Of course, many people will buy the same service later, and for some the probability of doing so is quite high. But the individual mandate makes no distinctions on any such basis. It sweeps in nearly everyone. If the mere possibility that you might purchase a similar service somewhere else is enough to count as “activity” and therefore regulable under the Commerce Clause, then almost any regulatory mandate would be permissible.

On the first point, so what?  The fact that there are people at the margins who might make substantially different healthcare consumption decisions but for the individual mandate does not make a regulation directed at the mass of people who would not meaningfully less germane to interstate commerce.  Perfection of fit is not the Constitutional standard for exercise of the commerce power.

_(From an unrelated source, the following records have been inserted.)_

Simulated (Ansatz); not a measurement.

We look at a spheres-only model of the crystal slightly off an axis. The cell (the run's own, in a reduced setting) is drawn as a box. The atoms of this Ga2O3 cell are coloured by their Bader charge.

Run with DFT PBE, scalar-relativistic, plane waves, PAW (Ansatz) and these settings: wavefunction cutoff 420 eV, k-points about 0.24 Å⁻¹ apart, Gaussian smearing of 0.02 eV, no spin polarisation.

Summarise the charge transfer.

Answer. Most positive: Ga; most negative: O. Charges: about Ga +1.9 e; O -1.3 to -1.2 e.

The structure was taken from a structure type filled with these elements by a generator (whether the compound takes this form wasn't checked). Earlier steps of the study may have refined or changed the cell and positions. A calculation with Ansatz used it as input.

On the second point, the slope is hardly as slippery as all that.  That most people, regardless of their insurance status, will seek, and at least to some extent receive, whatever services are necessary to preserve their lives and health in our society is hardly a “mere possibility” — it is a given.  There may be extreme exercises of the commerce power that should give rise to concern about the creeping insinuation of government into personal decisions that are only tangentially related to economic activity, but this is not one of them.  And today’s Supreme Court has shown little hesitation in striking down regulations that are only pretextually related to commerce.

The bottom line: Score one for sanity.  But there will be plenty of opportunities yet for hysteria to prevail.